POLS 395: American Electoral Democracy

Spring 2009

T and R 11:00-12:15

DU 252

 

Dr. Matt Streb

Office: Zulauf 407

EMAIL: mstreb@niu.edu

Office Hours: T and R, 2:00-4:00

 

Course Description: Americans generally are united in their belief that democracy is a good thing, that people should have a voice in government, and any attempt to limit democracy is bad.  However, democracy is a complex concept, and, while we know we want to live in a democracy, there is great debate over what that democracy should look like.  For example, in a representative democracy we must elect some people to serve our interests, but specifically who?  Should American democracy be completely representative in nature or should citizens be allowed direct input on some policies?  What should the rules of our elections be regarding issues such as money and ballot access?  These are just a few of dozens of questions one must ask when deciding what a model electoral democracy should look like, and they are some of the questions with which we will grapple in this class. 

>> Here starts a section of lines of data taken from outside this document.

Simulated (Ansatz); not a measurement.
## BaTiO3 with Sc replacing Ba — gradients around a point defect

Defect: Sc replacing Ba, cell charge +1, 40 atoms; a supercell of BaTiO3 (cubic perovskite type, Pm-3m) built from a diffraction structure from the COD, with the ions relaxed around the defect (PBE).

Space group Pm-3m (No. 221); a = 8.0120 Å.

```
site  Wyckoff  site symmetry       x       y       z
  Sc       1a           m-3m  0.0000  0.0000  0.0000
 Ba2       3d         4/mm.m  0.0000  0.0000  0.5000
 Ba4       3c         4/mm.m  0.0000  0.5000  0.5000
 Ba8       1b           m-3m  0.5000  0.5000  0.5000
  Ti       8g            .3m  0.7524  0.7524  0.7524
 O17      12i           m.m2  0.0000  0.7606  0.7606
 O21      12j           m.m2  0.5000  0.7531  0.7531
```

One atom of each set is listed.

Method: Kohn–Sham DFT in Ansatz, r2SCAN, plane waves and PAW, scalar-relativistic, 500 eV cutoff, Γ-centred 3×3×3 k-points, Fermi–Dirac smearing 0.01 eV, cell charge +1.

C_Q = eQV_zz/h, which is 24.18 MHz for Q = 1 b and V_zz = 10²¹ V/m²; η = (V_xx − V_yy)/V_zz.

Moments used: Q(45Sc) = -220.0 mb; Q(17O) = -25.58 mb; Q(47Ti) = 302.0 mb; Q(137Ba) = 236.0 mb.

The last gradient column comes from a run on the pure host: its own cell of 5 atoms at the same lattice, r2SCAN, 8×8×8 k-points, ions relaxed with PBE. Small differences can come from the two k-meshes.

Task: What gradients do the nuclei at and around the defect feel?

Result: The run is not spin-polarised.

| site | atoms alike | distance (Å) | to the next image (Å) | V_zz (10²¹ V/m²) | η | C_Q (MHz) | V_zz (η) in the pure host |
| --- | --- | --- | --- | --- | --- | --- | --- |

            The goal of this course is to get students to think about what constitutes a model electoral democracy.  We will limit our discussion to electoral democracy.  We will not consider such issues as whether the Senate is democratic or whether judicial review is undemocratic.  While certainly important questions in their own right, the focus here will be on creating an effective electoral system in the United States. 

 

Grading: You will receive four grades over the course of the semester. 

 

Exams:  You will take 3 exams (two midterms and a final), each worth 25% of your final grade.  The dates of the exams are listed on the course schedule.  The exams will be comprised of some combination of multiple choice, short answer, short essay, and identification terms.  The final will not be cumulative and will cover only the material discussed after the second midterm.  You must bring a bluebook with you to take your exam. 

 

Paper:  You must also write a 10-12 page paper, worth 25% of your final grade and due at the beginning of class on Tuesday, April 21st.  For the paper, you must put forth one electoral reform that the federal or state governments should enact.  I will not accept any papers on the electoral college.  Broaden your horizons!  In the paper, you will want to articulate what the reform is and what problem it will solve.  You will also want to anticipate possible criticisms of your reform and respond accordingly. 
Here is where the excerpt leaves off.